What kind of photons an observer may measure in the scattered light?

If the system and the measuring device are fixed in the laboratory frame, then the observer will see all oscillation of fields having the same frequency f as the laser. He will see photons whose energy matches the photons in the laser beam.

But let us then make the measuring device to move at a constant speed v relative to the laboratory frame.

The waveform close to the object has a complex form. The Fourier decomposition of the signal received by the measuring device will have many frequencies, some of them very high.

The observer may see a photon which has much higher energy than the photons emitted by the laser.

How do we interpret this? If the laser sends, say, one photon of energy E in a second, how can the observer see a photon with a much higher energy E'? Is energy conserved?

Seeing a high-energy photon has an extremely low probability, though.

We have discussed the analogous problem in the context of an accelerating laser, or an accelerating observer. There is no obvious way to match individual photons in emission to photons in absorption. We have called this problem the "real Unruh effect".
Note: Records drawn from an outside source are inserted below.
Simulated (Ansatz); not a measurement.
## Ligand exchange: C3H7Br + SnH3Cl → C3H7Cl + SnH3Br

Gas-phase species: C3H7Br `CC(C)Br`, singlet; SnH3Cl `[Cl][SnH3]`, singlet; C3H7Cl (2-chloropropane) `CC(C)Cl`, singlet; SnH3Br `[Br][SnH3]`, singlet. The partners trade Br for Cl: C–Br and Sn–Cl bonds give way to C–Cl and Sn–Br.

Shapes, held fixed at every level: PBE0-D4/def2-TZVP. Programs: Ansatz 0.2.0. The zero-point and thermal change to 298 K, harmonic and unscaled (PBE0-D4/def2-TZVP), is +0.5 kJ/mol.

In purely classical physics there is no problem. Energy in a wave of frequency f can be transformed to energy in a wave of much higher frequency f'. It is quantization which poses the problem here.


The length scale problem is ubiquitous


We have been studying bremsstrahlung in the past weeks. The "length scale" problem is that an electron passing very close to a proton should classically emit photons of very high energy. What wipes away these photons? Our new observation in this blog post shows that a similar problem exists in very mundane scattering of laser light.